What I really like though, are the fall colors.
As mentioned, in Half Moon Bay one color dominates all in October:
The "Pumpkin Color"....
a bit farther away, in Napa Valley it gets a bit more divers...
...where red wine leaves contrast with deep blue grapes and persimmons are abundant.
But for the real deal one needs to travel to Vermont, right?

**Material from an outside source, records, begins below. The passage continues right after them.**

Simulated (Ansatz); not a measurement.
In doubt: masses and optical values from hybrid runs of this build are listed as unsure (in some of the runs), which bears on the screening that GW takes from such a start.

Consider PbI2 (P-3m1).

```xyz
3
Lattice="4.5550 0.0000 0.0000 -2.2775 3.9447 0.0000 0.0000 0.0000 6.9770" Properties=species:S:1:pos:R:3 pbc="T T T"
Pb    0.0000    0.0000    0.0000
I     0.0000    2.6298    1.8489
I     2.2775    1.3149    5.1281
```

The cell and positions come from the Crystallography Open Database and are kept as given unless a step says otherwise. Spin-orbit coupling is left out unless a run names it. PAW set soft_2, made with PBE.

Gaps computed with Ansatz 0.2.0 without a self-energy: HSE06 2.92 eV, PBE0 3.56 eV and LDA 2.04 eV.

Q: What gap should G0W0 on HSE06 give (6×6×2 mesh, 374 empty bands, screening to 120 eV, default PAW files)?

On a recent trip to Bend, Central Oregon, I was taken away by the sheer beauty of the fall color display. I even overheard a lady telling her friend, that Oregon is right there next to Vermont in it's display of fall colors. Well, I have never been to Vermont, but I can't imagine how it can be any better than what I saw here:
Cultus Lake Aspens and a street scene in downtown Bend
I especially liked the display of fall colors along the Deschutes River, where the colors a beautifully contrasted by the deep black lava:
The scientist in me of course was curious why there is so much fall color in one place, while an other has only a bit. So I tried to research it a bit. I learned, that the red and yellow colors are in the leafs all year round, but are outnumbered by the vital Chlorophyll. As the days grow shorter the Chlorophyll dwindles and the "carotenoide" can take over. But in the Bay Area days grow shorter, too and except a tree here and there there is not much of fall foliage around.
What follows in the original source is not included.